Here I am in Terminal 5 at Heathrow. I was here yesterday afternoon and evening too, thinking (foolishly) that I had beaten the curse of BA by having no bags to check in. I am trying to fly to Budapest.
Everything went well yesterday until about an hour before boarding, when a delay was signalled. OK, not too serious, and a gate allocation duly appeared, and we all duly appeared at the gate. To wait. And wait. About 50 minutes after the new departure time, with no boarding and no announcements, the sign went blank and then blinked "Gate Closed". The five members of BA staff at the gate clearly did not have the full picture of what was happening. Terminal 5 is not short of BA staff, as I found out on my depressing journey back through the arrivals area after (finally) the cancellation of the flight was announced. They pretty much lined our route, handing out bottles of water (a la London marathon drink-stations) and leaflets telling us that BA were unable to arrange any hotel accommodation. The reason for not being able to set people up with hotels was basically that London is full of people watching Wimbledon (that's what it said!). The silver lining in this cloud was the BA staff member on the customer service desk, who was polite, empathic and able to book me on to flights the next day. I've been up-graded, too, which means instead of paying £1 for 10 minutes to surf the net outside the omnipresent Starbucks, I am in the BA private lounge watching the departures board - which is now showing my re-booked flight as delayed!

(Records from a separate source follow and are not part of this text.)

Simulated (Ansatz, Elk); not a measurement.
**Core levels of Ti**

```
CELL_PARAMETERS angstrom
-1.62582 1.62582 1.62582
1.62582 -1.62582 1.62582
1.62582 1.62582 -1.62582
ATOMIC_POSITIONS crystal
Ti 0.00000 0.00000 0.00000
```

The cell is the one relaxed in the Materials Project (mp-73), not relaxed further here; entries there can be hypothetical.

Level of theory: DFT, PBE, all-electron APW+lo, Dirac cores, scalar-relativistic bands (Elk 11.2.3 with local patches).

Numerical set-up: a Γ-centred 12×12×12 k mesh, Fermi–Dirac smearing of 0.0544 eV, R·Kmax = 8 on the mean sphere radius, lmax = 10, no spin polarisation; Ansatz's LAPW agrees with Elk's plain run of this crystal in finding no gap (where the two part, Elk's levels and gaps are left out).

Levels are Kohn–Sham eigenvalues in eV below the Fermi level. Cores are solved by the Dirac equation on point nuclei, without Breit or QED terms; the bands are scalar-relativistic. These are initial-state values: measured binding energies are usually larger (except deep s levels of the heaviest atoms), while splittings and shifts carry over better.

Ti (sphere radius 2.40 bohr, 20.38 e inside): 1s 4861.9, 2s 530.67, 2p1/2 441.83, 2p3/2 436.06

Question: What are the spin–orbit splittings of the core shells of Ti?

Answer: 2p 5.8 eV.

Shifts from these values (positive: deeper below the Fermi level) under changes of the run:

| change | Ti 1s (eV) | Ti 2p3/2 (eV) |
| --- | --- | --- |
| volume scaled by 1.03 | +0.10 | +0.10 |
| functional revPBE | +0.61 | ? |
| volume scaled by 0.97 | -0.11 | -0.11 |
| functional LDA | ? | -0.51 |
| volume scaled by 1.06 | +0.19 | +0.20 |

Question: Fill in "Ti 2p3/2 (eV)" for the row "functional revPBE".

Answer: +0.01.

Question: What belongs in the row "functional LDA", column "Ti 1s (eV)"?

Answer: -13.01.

At least I can do some reflection. And reading (I'm reading "Mind & Nature: a necessary unity" by Gregory Bateson, which will be worth several Blog postings in its own right. And surfing, of course - I'm now fully up to date with all my Scrabulous matches and I've seen my book jump in the Lulu rankings from 99,326 to 44, 885 (a seismic move that even Henley would envy). Not bad what 8 copies sold can do for an author.